Somebody tipped over a bag full of a white powdery substance. Most of what fell out splayed across the dirty wooden table, but about a cup poured onto the dirt floor of the open-air Baraza at our research site in a remote part of the Congo’s Ituri Forest. Embarrassed about tipping onto the ground more of this valuable substance than most people living within 50 kilometers would ever see in one day, the tipper started to push loose dirt onto the powder to cover it up. But the spill had been noticed by two children lounging nearby; in what seemed like a fraction of a second, the boys were face down on the ground licking up the spilled material, taking with it mouthfuls of dirt and who knows what parasites and other kooties. It was a sudden and short lived fiasco and a scene etched hard into my mind. To this day, decades later, when I think of this I breathe a sigh of relief that it was not me who tipped over the bag of white sugar.
These kids and everyone else in the Baraza that day were very familiar with sugarcane. Everyone grew at least a little. Sugarcane was to the Ituri Forest villagers what Hastas is to urban gardeners in the US. Everyone grew at least a little where it would fit and not get trampled or take up extra gardening space for real food.
The sugarcane was eaten raw. You would use a machete to cut a off a long section of the giant grass plant, and carry it around. With your teeth or with the help of a knife you would slice open a section of the cane and chew on it, sucking out the sweet water inside. When the sugarcane was ripe, the pathways and, really, any open surface would be littered with spent wadges. But still, not much sugarcane is grown in the Congo compared to other crops then or now. Sugarcane, originally from the Pacific and India, was, however, grown for centuries in large quantities where it was transplanted in the New World. You probably know of it as one of the vertices of the Triangle Trade (sugarcane = rum). But there is still a connection to these kids, the two who scarfed up the dirt and sand and sugar spilled on the baraza floor.
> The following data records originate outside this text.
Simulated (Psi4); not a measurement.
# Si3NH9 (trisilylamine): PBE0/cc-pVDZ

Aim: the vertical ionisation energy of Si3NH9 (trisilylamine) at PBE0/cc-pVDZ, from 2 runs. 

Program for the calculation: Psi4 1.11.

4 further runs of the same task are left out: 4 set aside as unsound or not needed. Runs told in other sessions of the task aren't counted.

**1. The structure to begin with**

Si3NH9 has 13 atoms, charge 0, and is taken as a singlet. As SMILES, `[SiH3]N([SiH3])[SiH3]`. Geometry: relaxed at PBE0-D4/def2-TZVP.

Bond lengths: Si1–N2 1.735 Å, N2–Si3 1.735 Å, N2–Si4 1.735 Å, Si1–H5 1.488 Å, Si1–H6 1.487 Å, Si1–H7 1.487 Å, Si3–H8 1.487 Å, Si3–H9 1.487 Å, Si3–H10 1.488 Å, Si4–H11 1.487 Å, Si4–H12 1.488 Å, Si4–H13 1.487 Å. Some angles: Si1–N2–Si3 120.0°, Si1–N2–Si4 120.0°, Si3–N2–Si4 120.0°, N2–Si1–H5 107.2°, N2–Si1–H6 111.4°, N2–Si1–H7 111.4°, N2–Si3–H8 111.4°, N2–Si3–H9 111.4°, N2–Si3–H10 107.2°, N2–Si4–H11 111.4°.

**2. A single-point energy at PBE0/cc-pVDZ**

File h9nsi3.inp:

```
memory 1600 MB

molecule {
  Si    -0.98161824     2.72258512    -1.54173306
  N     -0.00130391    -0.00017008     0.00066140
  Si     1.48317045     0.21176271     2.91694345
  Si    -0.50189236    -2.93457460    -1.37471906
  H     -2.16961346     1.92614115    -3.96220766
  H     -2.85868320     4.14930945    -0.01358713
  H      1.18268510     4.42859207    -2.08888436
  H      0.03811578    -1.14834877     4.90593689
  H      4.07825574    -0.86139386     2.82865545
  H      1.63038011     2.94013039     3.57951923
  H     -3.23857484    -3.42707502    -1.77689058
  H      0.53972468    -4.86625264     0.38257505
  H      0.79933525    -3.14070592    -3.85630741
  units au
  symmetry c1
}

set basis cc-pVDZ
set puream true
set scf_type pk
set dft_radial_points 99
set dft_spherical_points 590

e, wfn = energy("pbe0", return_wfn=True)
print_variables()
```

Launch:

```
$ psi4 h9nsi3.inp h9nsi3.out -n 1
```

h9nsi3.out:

No sense sugar-coating it. The story of sugar is the story of slavery. The Congo was probably not the biggest source of slaves for the Caribbean and South America. The eastern Congo, especially, was on the Indian Ocean slave route. But generally speaking, West and Central Africa supplied millions of people, captured, owned and sold, to the sugar plantations of the Caribbean. Over the centuries since its introduction to West Asia and Europe, and by extension, the New World, sugar grew in importance from a rarity to a common element in the diet, often carrying with it symbolic importance as an indicator of class or by its use in food art. Sugar is distilled and concentrated solar energy that preserves well and is easily transported. The production and distribution of sugar is one of a handful, maybe the most important of engines for the rise of Immanuel Wallerstein’s global system (that I almost did my PhD on by the way).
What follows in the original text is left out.